Vine dining

Photography: Antonia Pesenti

On a hot, still night in Mildura some years ago, I prepared dinner in a shed for 100 people. Some fabulous women with Sicilian and Calabrian backgrounds joined me in cooking their traditional dishes, so it was a memorable evening on the food front. But it was the setting that made the night quite extraordinary: guests were seated in the vineyard at white-linen-covered trestle tables set on the red-clay earth underneath a canopy of grapevines.
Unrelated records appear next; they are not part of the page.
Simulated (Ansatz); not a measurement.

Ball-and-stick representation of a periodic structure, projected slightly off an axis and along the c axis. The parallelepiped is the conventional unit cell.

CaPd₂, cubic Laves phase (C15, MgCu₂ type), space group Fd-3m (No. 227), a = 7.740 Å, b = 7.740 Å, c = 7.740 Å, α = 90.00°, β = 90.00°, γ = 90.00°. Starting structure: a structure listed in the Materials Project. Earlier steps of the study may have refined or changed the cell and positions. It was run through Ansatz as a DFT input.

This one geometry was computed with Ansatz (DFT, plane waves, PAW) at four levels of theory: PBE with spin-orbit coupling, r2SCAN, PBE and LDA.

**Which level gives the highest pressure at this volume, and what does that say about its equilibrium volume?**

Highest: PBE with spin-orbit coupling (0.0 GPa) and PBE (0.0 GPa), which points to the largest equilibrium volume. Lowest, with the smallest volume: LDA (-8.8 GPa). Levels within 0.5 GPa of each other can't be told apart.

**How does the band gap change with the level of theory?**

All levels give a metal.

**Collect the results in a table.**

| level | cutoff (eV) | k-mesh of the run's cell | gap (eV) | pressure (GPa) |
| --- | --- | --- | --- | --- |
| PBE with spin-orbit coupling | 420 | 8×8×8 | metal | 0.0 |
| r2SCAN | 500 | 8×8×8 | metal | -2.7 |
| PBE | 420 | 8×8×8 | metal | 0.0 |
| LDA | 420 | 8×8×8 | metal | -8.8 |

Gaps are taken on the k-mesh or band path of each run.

And these were not just any old grapevines, but the vines of Elina and Gino Garreffa, owners of Tabletop Grapes. The Garreffas have been growing export-quality grapes in the Mildura region since the '80s, and they train their vines along high pergola trellising to form low green canopies, as is traditional in southern Italy where Gino grew up. You could, at a crouch, walk underneath the canopy, pluck a fat, ripe grape from the vine and toss the delicious fruit straight in your mouth. Magical.

Grapes are at the peak of their season in February and March, and there are many ways they can be enjoyed. Fresh red grapes can be made into a delicious simple salad with rocket leaves, roasted hazelnuts, basil and chives. I have this salad with sourdough - toasted and drizzled with extra-virgin olive oil - and a thick slice of young goat's cheese or marinated feta.

A dish I like to serve for lunch in autumn is ricotta baked in the oven with red grapes. I especially enjoy the fresh ricotta made by Georgio Linguanti from La Latteria. Cut the ricotta into fat wedges, place them on an oven tray with a bunch of red grapes, drizzle everything generously with the best extra-virgin olive oil and salt flakes and bake. Served warm with crusty white bread, the combination of the subtle, creamy and slightly caramelised ricotta along with the savoury bread, sharp olive oil and intensely sweet fruit, makes a delicious dish.

Grapes are also really good with any kind of poultry. To make a sauce, cut the grapes in half and throw them in a pan that's been used to sauté chicken, then add verjuice and a touch of cold butter, or lightly warm them on the barbecue before serving them with marinated quail that's been wrapped in vine leaves and grilled.

Fresh grapes can be lovely cut and added to sugar syrup to pour over desserts: I make one with autumn royal or crimson seedless grapes, vanilla and honey to serve with a yoghurt panna cotta.

As well as fresh grapes, the Garreffas also produce very special dried fruit. I've been serving their dried clusters of muscats and raisins with cheese ever since that wonderful evening under their vines. The flame raisins are my favourite; they have a rich sweetness and lightly caramelised flavour.

I remember when I visited the Garreffas' farm in Mildura being struck by the sight of hundreds of rickety wooden drying racks alongside the roads. But when you learn that the surrounding regions of Sunraysia, the Riverina and the Riverland are home to some of the largest producers of dried sultanas, raisins and currants in Australia, it's not surprising.

Maybe I've been spoiled, but I have to say that for me, the majority of dried fruit produced in Australia is not as good as it could be. But I recently found an excellent producer of dried raisins and sultanas at my local farmers' market - the flavour, texture and richness of the fruit are exceptional. As are the sultanas made by Demeter Biodynamic - possibly the best I've tried. All the producers I've mentioned dry their fruit naturally, without the use of any chemicals or preservatives.

The grapevine truly is an extraordinary plant and its uses in the kitchen are many and varied. Young vine leaves can be used to wrap sardines, quail or salmon before barbecuing, while mature vine leaves can be pickled and make excellent wrappers for dolmades. The vine cuttings, too, once dried, make a very nice source of fragrant wood for grilling or smoking fish. And verjuice, the juice of unripe grapes, is yet another wonderful grape product. The juice is tart and can be used like vinegar, but it's more gentle and less acidic. Verjuice is very nice splashed in a pan that has just been used to sauté veal fillets or chicken (or any kind of poultry in fact), as it makes a great deglazing sauce. And of course, all of these dishes can only be bettered with a glass of wine. Enjoy.